Hours later, President Obama addressed his nation to say he'd just spoken with Egypt's head of state, Hosni Mubarak, and encouraged him "to refrain from any violence against peaceful protesters." So with one hand the US wags its finger at Mubarak for repressing the will of the people, while with it other it hands him the tools with which to do so.

According to the Congressional Research Service, in 2008 the US accounted for $37.8 billion of the $55.2 billion total global trade in weapons. Tear gas to Egypt. Bullets to Israel. Fighter jets to Saudi Arabia. Missiles to Taiwan. We're like BASF in those ads: We don't start the conflict, we just make it better. And our arms sales work not only against our purported desire for the spread of democracy, but our diplomatic and military interests as well. We fret about China flexing its military muscles, yet we sell missiles to its oldest enemy.

This is, quite literally, insane. US international trade is around $160 billion a month. Surely the less than 2 percent of this total we'd give up by withdrawing from this killers' market could be recovered by an equivalent reduction in the Pentagon spending necessary to deter the threats created by our involvement in it.

It can be argued, in some cases, that strengthening one side of a mini-Cold War (such as that which has simmered between China and Taiwan since 1948) might help prevent the region from boiling over. But against whom is Saudi Arabia protecting itself with our F-16s? Iran? Iran has barely ever used its air force in an offensive posture, even during its eight-year war with Iraq, and with sanctions it's likely to be struggling to maintain its meager fleet. Israel? Israel takes its orders from the US. And any attack by either country on the guardians of Islam's holiest shrines would spark a revolt in the Muslim world that would make recent protests in North Africa look like Jon Stewart's rally in Washington last October.

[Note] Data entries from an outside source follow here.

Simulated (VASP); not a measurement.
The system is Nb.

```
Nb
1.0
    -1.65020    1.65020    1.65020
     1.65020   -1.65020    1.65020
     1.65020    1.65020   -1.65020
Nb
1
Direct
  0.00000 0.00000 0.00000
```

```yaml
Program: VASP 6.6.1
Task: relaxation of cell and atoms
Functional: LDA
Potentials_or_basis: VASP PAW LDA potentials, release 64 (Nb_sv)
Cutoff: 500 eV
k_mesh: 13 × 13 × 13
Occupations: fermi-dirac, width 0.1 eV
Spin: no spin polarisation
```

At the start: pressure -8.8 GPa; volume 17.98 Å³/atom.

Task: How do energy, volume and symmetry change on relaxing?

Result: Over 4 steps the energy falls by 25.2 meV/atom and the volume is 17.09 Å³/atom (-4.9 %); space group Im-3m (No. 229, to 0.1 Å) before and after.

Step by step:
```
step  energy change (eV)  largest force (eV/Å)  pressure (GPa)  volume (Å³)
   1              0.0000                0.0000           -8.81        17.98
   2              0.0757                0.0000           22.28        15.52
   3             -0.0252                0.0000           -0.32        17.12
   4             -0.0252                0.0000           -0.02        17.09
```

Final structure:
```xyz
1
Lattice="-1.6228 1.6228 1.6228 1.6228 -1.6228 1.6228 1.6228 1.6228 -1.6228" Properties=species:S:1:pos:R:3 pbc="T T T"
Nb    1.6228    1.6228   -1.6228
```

And it's difficult to imagine whom those teargas canisters in Egypt and Tunisia were meant for other than peaceful domestic protesters; if they were violent, shooting would be justified. If they're not violent, they have the right, protected by international law, not to have teargas fired at them.

Surely there are other places on earth where a tyrant can buy his teargas. But our withdrawal from much of the international arms market would send a powerful signal. Just as the horrors of Abu Ghraib and hypocrisy of our terminal detention of enemy combatants harmed US standing as moral exemplars on the world stage, pretending to advocate for peace while we prepare nations for war provokes justifiable scoffing and shaking heads on the Arab street--and the east Asian and sub-Saharan African street as well. It's time for President Obama to announce that no longer will arm the world's dictators and war-makers.